I’m worried more about my underwear. They could soon all be taken by my daughter and her cats.
I realize this may be disturbing to read with your morning coffee, but I assure you it’s no less troubling to write about such a family conspiracy, that is if you consider our growing gaggle of animals, cats specifically, as family.
We recently returned to our East African home to find our one young feline, Mrs. Princess, had birthed a couple of kittens. While we were still unpacking, her sister, Mister Bubbles – yes, “Mister” is a she – pushed out four more. This, one night in a cardboard box just two feet from Zak, our mammoth, long-haired German-Shepherd who sleeps at the back door.
Candy is our troubled tomcat, a playboy rarely around even for holidays but now home as the doting father. We’ve also somehow accumulated some rabbits and you know what rabbits do. Add the wild monkeys running around and the tortoise my son is pushing for and it’s a regular funny farm around here.
Now when I was a boy the annual family Christmas photo always included our cats. Also, I’m the sort of father who reads my children Narnia, that magical place where nothing would happen if it weren’t for the animals who talk and all that and are led by that unsafe but gentle cat, Aslan, that lion who’s creator and redeemer and general mysterious force.
Even so, all these cats are now making my own home one of those clear and present dangers.
To clarify, my underwear are in question because, in my foolish fatherly pride, I bet my entire supply that my daughter, Liz , could never-ever teach any cat to come and sit and shake a paw. Zak barely does this and he’s known for his sharp wits while protecting us.
Yes, before Zak, over the years in Africa we were robbed of various goods worth thousands of dollars. That includes my boy’s underwear, once ripped off the back clothesline by Ugandan children who’d never make the sort of bet I’ve just made with Liz.
She’s 11, by the way, young, but sly, and she somehow already has Mrs. Princess coming and sitting. Apparently now it’s just the paw-shaking to nail down. This, with the help of training material my daughter managed to bring from our local Pet Smart in Ancaster.
Uganda, as you might imagine, doesn’t have big box stores for pets. Here a big box is what Ugandans ask for when some newly-arrived expatriates empty their moving goods. I can also tell you that if you’re a pet in Africa, you’re not as worried about Ebola or terror as much as getting flattened on some old road and left to rot like the dead deer on Michigan’s I-69.
This is one of the starkest differences between African and Canadian life. Parts of Africa have a growing middle class, sure, but if you’re a common pet you won’t find a Milk Bone, never-mind potty-times chimes or training pads or any other paraphernalia now filling Canadian pet stores called “smart.”
I’m just waiting for such smart-stores to open their book section so freshly-manicured and blow-dried Fifi can sip a latte while reading some bestseller about how to deal with her sexual anxieties. This, the result of the activists who insist that every dog, so-to-speak, deserves their day, their rights and their dignity and, well, a passenger airline seat too.

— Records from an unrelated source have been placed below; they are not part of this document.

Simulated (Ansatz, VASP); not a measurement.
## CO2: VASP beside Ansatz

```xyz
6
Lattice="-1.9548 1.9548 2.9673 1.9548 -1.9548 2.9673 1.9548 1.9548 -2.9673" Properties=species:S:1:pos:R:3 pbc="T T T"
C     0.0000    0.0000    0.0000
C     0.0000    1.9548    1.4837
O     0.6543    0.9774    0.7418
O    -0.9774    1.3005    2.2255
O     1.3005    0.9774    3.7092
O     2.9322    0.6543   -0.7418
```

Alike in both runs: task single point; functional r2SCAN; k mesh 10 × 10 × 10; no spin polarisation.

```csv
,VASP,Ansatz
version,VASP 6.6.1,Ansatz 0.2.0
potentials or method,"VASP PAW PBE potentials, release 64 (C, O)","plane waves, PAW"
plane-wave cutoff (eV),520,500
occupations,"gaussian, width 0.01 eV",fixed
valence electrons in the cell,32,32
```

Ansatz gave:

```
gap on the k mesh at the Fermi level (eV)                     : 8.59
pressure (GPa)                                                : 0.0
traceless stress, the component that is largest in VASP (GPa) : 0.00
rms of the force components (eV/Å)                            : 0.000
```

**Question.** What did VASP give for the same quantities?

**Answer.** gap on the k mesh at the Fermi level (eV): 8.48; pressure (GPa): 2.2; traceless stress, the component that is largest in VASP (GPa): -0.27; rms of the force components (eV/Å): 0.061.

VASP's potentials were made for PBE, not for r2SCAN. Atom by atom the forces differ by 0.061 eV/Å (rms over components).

In either case, I’m now working hard to minimize the cat count and keep my backside covered. One kitten’s already been given to a Ugandan friend. And, since he happened to be around, the vet fixed Mrs. Princess. Mister Bubbles is next. This kind Ugandan vet has even assured me that he can find good homes for her four kittens. Imagine.
And my beautiful daughter? She’s now busy with other things, like, uh, schoolwork. That just increased. To eight days a week.